The toolkit adopts a modular design, with clear data flow interfaces connecting components. Core modules include:
Data Acquisition Layer: ogsdownloader.py is implemented based on ObsPy's MassDownloader, supporting batch download of waveform data from multiple FDSN data centers such as INGV, GFZ, IRIS, ETH, ORFEUS. It supports rectangular or circular geographic area selection, automatic directory storage by date, and EIDA token authentication for restricted data access.
Format Parsing Layer: For the four proprietary formats (.dat, .hpl, .pun, .txt) historically used by OGS, dedicated parsers are implemented respectively, exposing a consistent interface through the unified OGSDataFile abstract base class. The parsed data is converted into the standard Pandas DataFrame format for subsequent analysis.
Catalog Management Core: ogscatalog.py is the heart of the entire toolkit, providing advanced functions such as lazy loading, geofence filtering, and Parquet partition storage. It supports efficient filtering by date range and geographic polygon, with built-in visualization methods including event distribution maps, cumulative curves, magnitude histograms, etc.
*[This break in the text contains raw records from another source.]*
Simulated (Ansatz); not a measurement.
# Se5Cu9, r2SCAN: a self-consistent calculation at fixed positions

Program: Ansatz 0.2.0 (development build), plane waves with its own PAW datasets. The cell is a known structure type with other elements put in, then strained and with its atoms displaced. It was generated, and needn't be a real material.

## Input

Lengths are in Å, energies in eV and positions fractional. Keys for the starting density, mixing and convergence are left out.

Clustering Analysis Engine: ogsclustering.py implements 13 clustering algorithms, including K-Means, MiniBatchKMeans, BisectingKMeans, DBSCAN, HDBSCAN, OPTICS, Advanced Density Peaks, Hierarchical Clustering, Feature Hierarchical Clustering, Affinity Propagation, Mean Shift, Spectral Clustering, and Birch. Each algorithm is equipped with a hyperparameter optimization mechanism and performance comparison through a unified evaluation index interface (Silhouette Coefficient, Calinski-Harabasz Index, Davies-Bouldin Index, etc.).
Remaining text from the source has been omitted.